Energy: The Shock Finally Fades
Two weeks ago, this letter wondered whether the light at the end of the pipeline was daylight or an oncoming train. This week it looks more like daylight. Traffic through the Strait of Hormuz recovered to nearly half its typical pre-war level by midweek, and the fitful normalization of energy markets has become the dominant theme. The average price of a gallon of gasoline dropped below $4 for the first time since March, though it remains more than 30% above where it sat before the war, a reminder that relief and full recovery are not the same thing.
Consumers noticed. The University of Michigan sentiment index climbed to 49.5 in June from 44.8 in May, with the improvement reaching across every income group, although the index still sits 13% below its pre-war reading. Inflation expectations softened in tandem: the year-ahead measure eased to 4.6%, and the long-run measure slipped to 3.3%. Steadier expectations matter more than the levels themselves, because they give the Federal Reserve room to treat the oil spike as a one-off rather than the opening of a new inflation regime.
The plumbing behind the headlines is draining, too. Oxford Economics’ supply-chain stress tracker reached its highest level since 2022 in May, but the pressure came almost entirely from freight costs rather than the broad seizure of 2021 and 2022. Ocean freight rates ran nearly 40% above their pre-war average on costly fuel, and as crude prices fall, those rates should drift back down. Easing fertilizer prices tilt the risk to the food inflation outlook lower, a welcome turn given the earlier worry that food prices could accelerate toward 4.8% by early next year.

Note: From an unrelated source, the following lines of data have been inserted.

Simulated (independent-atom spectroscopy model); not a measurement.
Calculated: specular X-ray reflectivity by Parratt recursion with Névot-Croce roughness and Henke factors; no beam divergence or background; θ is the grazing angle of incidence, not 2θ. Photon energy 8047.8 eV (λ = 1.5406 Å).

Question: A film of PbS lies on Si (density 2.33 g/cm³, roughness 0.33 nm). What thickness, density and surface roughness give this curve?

- Key Takeaway: The energy shock that drove much of this year’s pain is unwinding, slowly and unevenly, and the steadier inflation expectations that come with it hand the Fed a reason to view the oil spike as temporary rather than structural.
Inflation: The Peak Confirmed, the Core Still Stubborn
Headline PCE inflation came in at 4.1% in May, which might just mark the peak as gasoline prices have fallen close to 10% so far in June. The fever, to borrow the metaphor from earlier issues, appears to have broken.
The core tells a more stubborn story. Core PCE inflation nudged up to 3.4% from 3.3%, and the source of the stickiness is telling: it sits in core goods that the AI buildout and energy passthrough keep pushing higher, rather than in services, where price growth stays moderate. This is the awkward part for monetary policy because a rate hike does little to cool a semiconductor shortage.
The AI hardware story now shows up on price tags consumers recognize. Apple announced price increases of nearly 20% across its computer and tablet products this week, and Microsoft raised prices on its gaming consoles. Those moves echo the pressure already visible in producer and import prices for electronics, and they will feed through to final consumer prices over the coming months.
- Key Takeaway: Headline inflation has very likely crested, but the core stays sticky in the one corner monetary policy can barely touch, an AI hardware boom that keeps lifting electronics prices even as energy relief works its way through the system.
The Consumer: Resilient, but Spending the Reserves
The American consumer keeps showing up to work, even if the paycheck is not growing. Personal spending rose a solid 0.7% in May, but downward revisions to earlier months did the quiet damage: first-quarter spending now reads as a 0.5% gain rather than 1.4%, and the second-quarter tracking estimate has slipped to 1.9%, below the 2.2% pace this letter cited only last week. Strong months no longer offset the weak ones the way they used to.
Where the money comes from matters as much as where it goes. Incomes also rose 0.7% in May, but mostly on one-off farm assistance and other government transfers rather than wages, and real disposable incomes are flat against a year ago. To keep spending, households have run down savings and, at the higher end, tapped rising financial wealth. The personal saving rate has fallen to 3%, well below the 4.6% average of 2025. Think of a household quietly working through the rainy-day fund while telling itself the rain will stop soon.
The relationship between consumer sentiment and spending has not held in recent years, however, the recent energy price shock negatively impacted both. The first half of the year saw consumer spending growth slow to below 2%. Although, sentiment has improved with cheaper gas, the recovery in power looks uneven. Low-income households, which spend a larger share of their budgets on gasoline, stand to gain most from cheaper energy.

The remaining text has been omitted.